Educate, agitate, organise: The Dalit student won’t be silenced
Indian universities’ already creaky record in academics and assimilation has taken another serious beating with the death of Rohith Vemula.analysis Updated: Jan 20, 2016 17:11 IST
Rohith Vemula did say in his letter that no one was responsible for his death, that nobody -- whether friends or enemies -- should be troubled for his death, which was his decision alone.
He talks of his love for writing and nature, science and the stars. But his death has triggered agitation, and organisation. And, hopefully, some education will follow, as Rohith’s icon, Babasaheb Ambedkar said, “Educate, agitate, organise”.
For far too long, Indian universities, especially publicly funded ones, have functioned as safe houses for the privileged -- by caste, class, gender. But as inexorably as time, change has arrived. The glacially slow deepening of democracy in India is now reaching its tipping point and manifesting in the gradual change in the composition of the student body in both universities and professional colleges. Where it used to be as much as 95% Brahmin and upper-caste, now due to the families of the backward classes becoming more aspirational, the demographic dividend, and the Mandal legislation, there has been a slow but steady increase in diversity of these institutions. While the first lot of students from small towns and backward caste, Dalit and Adivasi groups may continue to face systemic oppression and exclusion, there are increasing numbers -- and voices -- of these young people who are no longer willing to take harassment.

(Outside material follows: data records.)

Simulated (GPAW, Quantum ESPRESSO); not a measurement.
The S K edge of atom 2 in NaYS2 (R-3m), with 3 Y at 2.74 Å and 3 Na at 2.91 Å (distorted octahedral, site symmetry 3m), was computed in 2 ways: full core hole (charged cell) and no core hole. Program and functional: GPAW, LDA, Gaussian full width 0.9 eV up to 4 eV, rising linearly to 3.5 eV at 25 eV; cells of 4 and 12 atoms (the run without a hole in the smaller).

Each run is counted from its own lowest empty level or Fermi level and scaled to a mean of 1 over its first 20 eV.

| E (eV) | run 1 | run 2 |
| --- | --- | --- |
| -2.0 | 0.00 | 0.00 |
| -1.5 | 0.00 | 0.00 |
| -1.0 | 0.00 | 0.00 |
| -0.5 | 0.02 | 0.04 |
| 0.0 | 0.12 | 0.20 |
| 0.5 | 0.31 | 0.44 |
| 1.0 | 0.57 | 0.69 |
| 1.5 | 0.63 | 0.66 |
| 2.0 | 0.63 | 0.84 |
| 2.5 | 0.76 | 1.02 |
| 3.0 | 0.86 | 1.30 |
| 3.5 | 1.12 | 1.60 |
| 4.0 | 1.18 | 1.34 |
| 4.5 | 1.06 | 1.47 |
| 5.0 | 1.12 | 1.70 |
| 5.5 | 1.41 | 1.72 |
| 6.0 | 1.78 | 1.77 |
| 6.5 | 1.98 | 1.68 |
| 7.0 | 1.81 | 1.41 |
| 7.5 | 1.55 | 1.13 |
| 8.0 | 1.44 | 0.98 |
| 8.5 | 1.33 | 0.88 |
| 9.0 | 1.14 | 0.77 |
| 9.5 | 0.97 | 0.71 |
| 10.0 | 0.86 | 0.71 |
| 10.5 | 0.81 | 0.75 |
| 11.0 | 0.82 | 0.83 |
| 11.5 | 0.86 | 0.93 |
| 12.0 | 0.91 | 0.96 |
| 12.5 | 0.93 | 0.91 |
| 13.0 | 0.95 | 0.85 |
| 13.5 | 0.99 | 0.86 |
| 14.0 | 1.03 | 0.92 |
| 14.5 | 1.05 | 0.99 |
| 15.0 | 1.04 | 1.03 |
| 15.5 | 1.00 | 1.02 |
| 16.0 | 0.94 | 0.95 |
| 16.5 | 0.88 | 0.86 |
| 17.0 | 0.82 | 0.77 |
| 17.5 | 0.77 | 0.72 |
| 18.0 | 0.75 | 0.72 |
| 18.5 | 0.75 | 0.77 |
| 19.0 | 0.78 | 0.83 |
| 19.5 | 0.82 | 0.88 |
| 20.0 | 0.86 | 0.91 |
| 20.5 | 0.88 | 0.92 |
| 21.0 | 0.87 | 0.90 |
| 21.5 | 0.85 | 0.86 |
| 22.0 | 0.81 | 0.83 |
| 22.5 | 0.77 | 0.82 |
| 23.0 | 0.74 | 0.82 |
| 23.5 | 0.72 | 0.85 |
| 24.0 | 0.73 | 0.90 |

For instance, even now, there are specific tables and hostel wings in one corner of the canteens and colleges --including AIIMS and JNU -- which are more or less relegated to the students from the ‘reserved’ category. But in the last six to eight years -- these youngsters are resisting. Small attempts at assertion started on campuses like JNU (Jawaharlal Nehru University), EFLU (English and Foreign Languages University) and Osmania University. They are also more willing to participate in resistance movements and struggles, and assertion of their identities and leaders like Periyar, Ambedkar, Savitribai and Jothirao Phule, etc, since it is they and their people who still experience the brunt of caste, caste, regional, language and gender disadvantage in these spaces. Leading to the issue in the IIT Madras, where the backward class and marginalised students who organised the Ambedkar-Periyar discussion club were penalised and then the action was retracted due to the blowback. There were assertions like the beef festival and Mahishasura celebrations in Osmania and JNU, as well as in University of Hyderabad. Indian academia has not taken kindly to these assertions of the subaltern youths.
In the last couple of years even ABVP, youth wing of the ruling BJP, has responded forcefully against the nascent struggles and assertions of the students in universities and professional colleges, particularly where these assertions uphold values which counter the majoritarian Hindutva ideology--basically militant nationalism laced with a generous dose of Brahminical values and perceived as conflicting with the equalitarian Constitutional values. The authorities have so far forgotten their real stature as upholders of free thought and dissent, and in conformity with their caste behaviors have allowed the HRD Ministry to dictate how such dissent should be suppressed. In the present case, smarting from the humiliation of apologising for and retracting abusive Facebook posts, ABVP approached the higher-ups to punish the five students from the Ambedkar Students Association: fellowships were withheld, and they were banned from entering the hostels and other buildings except their classrooms and labs, sparking criticism that the action smacked of untouchability practices. Their 14-day sleep-in protest in the open on campus culminated in Rohith’s suicide. In his letter dated 18th December to the authorities, he directly states that “they could supply ropes to the students to hang themselves, or serve them with 10 mg of sodium azide…”.
Indian universities’ already creaky record in academics has taken another serious beating. The reservation debate -”why do Dalits need reservation in education and employment after over sixty years?” has just got a fresh case study.
Not just the academy - the higher echelons of the bureaucracy, the professions, the media, the private sector - all these spaces are now changing, and likely to become - for better or for worse - much more diverse than in the past, and the ascendance of the ruling classes and castes is being breached slowly and steadily, increasing scope for friction in the near term. Hence, it is time for those who live in ivory towers and gated and walled palaces to understand that in the best and most just and democratic way possible, there is change afoot. Using young people from disadvantaged communities to fight their battles is not going to work for long. The winds of change are blowing, so society needs to set course for the future so the whole country and especially its youth from the marginalized groups get their place in the sun. The alternative can only be a bitter and protracted power struggle, the outcome of which is a foregone conclusion, given the highly diverse demographics of the population and which our country as a whole - and the ruling classes in particular - can ill afford.
(Cynthia Stephen is a Dalit activist and independent researcher who writes on the intersectionality between caste, gender and religion.)